Currency
Ukraine stopped sugar exports to the EU: what are the reasons
The Cabinet of Ministers of Ukraine has suspended sugar exports to the EU until the end of 2024, setting the sugar export quota at zero. This decision was made due to reaching the export limit set by the EU to avoid exceeding the quota. Updated export rules were also introduced for eggs, poultry, corn, cereals, and honey.
This was reported by the Ministry of Agrarian Policy and Food of Ukraine. "On June 1, the government introduced a zero sugar quota, which will be in effect until the end of the year. However, Ukrainian agricultural producers continue to export sugar to Africa, the Middle East, and the UK," explained Taras Vysotskyi, acting Minister of Agrarian Policy.

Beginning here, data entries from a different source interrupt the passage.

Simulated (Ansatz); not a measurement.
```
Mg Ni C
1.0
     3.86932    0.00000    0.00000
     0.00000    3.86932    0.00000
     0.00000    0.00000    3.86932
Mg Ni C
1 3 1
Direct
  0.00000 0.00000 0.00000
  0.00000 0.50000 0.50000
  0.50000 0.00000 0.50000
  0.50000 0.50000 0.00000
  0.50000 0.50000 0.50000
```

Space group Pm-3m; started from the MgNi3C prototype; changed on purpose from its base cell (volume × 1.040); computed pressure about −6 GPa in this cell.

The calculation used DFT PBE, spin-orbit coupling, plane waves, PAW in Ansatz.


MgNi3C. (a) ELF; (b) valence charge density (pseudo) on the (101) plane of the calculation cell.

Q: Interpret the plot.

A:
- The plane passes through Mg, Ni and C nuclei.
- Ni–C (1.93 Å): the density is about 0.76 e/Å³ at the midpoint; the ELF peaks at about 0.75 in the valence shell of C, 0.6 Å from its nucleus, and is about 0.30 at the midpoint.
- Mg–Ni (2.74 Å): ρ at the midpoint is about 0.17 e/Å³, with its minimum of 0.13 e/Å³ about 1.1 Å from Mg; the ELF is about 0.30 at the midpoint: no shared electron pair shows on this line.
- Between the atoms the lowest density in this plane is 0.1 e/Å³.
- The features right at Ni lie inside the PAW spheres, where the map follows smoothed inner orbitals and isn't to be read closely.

The fact is that the annual quota of 262 thousand tons has already been exhausted. The Ukrtsukor Association has asked the government to stop sugar exports, as Ukrainian exporters have already reached the limit for this year, as stipulated by the EU decision.
In general, according to Mr. Vysotskyi, there is enough sugar production for domestic consumption. This means that no shortage of the product and its prices are expected.
In addition to sugar, the government's resolution also imposes restrictions on the export of other agricultural products to the EU. In particular, export quotas for poultry meat and by-products are set at 132.3 thousand tons, including 3.7 thousand tons of turkey meat and by-products.
These changes may significantly affect the sugar market in Ukraine and the country's export opportunities. The reduction of quotas to zero means that Ukrainian producers will not be able to export sugar to the EU until the end of the year, which could lead to a surplus of products on the domestic market and potentially lower prices.
At the same time, the government seeks to ensure a balance in the market and compliance with the terms of the agreements with the EU. Given the high rate of exports, this decision may help to avoid exceeding the established quotas and ensure stability in the domestic sugar market.
According to government sources, this decision is part of a broader strategy to control agricultural exports to ensure compliance with international agreements and support the domestic economy. Future changes in export policy will depend on the development of the market situation and negotiations with partners in the EU.